Japanese multinational corporation Sharp is to purchase Toshiba Corp’s personal computer business for a very modest $36m (£27m).
Sharp, according to Reuters, exited the PC market back in 2011, and the small purchase price of the Toshiba PC division and its highly rated laptop range, indicates the ongoing difficulties the PC industry faces.
Meanwhile it was also reported that Sharp will issue $1.8 billion in new shares to buy back preferred stock from banks, signalling its return to financial stability after it was purchased by Taiwan-based Foxconn Group (formerly Hon Hai Precision Industry Co Ltd) back in 2016.
Foxconn’s acquisition of Sharp in 2016 was the first time the Taiwanese firm had purchased a major Japanese company.
Now thanks to its ownership of Sharp, it has purchased the brand of yet another Japanese electronic giant.
The tie-up of Foxconn’s manufacturing expertise, with Sharp’s and Toshiba’s electronics savvy, was welcomed by some analysts.
Toshiba currently builds PCs at its own plant in China.
“Foxconn is a PC contract manufacturer and has a great deal of expertise and production capacity,” Hiromi Yamaguchi, senior analyst at Euromonitor International was quoted by Reuters as saying.
“This acquisition will prove a further catalyst for more Sharp and Foxconn synergies.”
Essentially, the deal will see Sharp take an 80.1 percent stake in Toshiba’s PC unit on 1 October.
The deal is noteworthy considering Toshiba’s heritage in the PC arena. In 1985 it launched the world’s first laptop PC and sold 17.7 million PCs at its peak seven years ago.
But last year Toshiba only sold 1.4 million units.
It is fair to say that Toshiba has struggled in recent years.
Last year it sold a large part of its NAND chip unit to a consortium led by Bain Capital LP, in a deal worth $18bn (£13.5bn).
It has also sold its television business to Hisense and its white-goods business to China’s Midea Group.

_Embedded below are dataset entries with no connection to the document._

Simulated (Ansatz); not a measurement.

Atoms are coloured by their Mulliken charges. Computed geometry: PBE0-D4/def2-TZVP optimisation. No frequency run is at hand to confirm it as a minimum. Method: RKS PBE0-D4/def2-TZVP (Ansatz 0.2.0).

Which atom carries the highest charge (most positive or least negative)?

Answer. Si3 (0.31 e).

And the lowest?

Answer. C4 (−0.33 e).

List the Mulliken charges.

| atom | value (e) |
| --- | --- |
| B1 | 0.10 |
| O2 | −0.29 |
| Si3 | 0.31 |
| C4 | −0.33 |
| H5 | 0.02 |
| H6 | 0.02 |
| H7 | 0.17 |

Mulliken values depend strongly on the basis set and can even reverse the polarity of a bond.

It has also previously struggled to contend with a possible delisting from the Tokyo Stock Exchange as well as a bitter legal tussle with Western Digital, as it sought funds to cover billions of dollars in liabilities arising from now-bankrupt US nuclear unit Westinghouse.
But Toshiba has been under intense pressure ever since early 2015, when it was discovered that it had overstated operating profits by a total of 151.8 billion yen (£780m).
Even worse, the CEO of Toshiba was found to have been aware of a profit inflation scheme going back to 2008. The CEO and a number of other executives resigned as a result.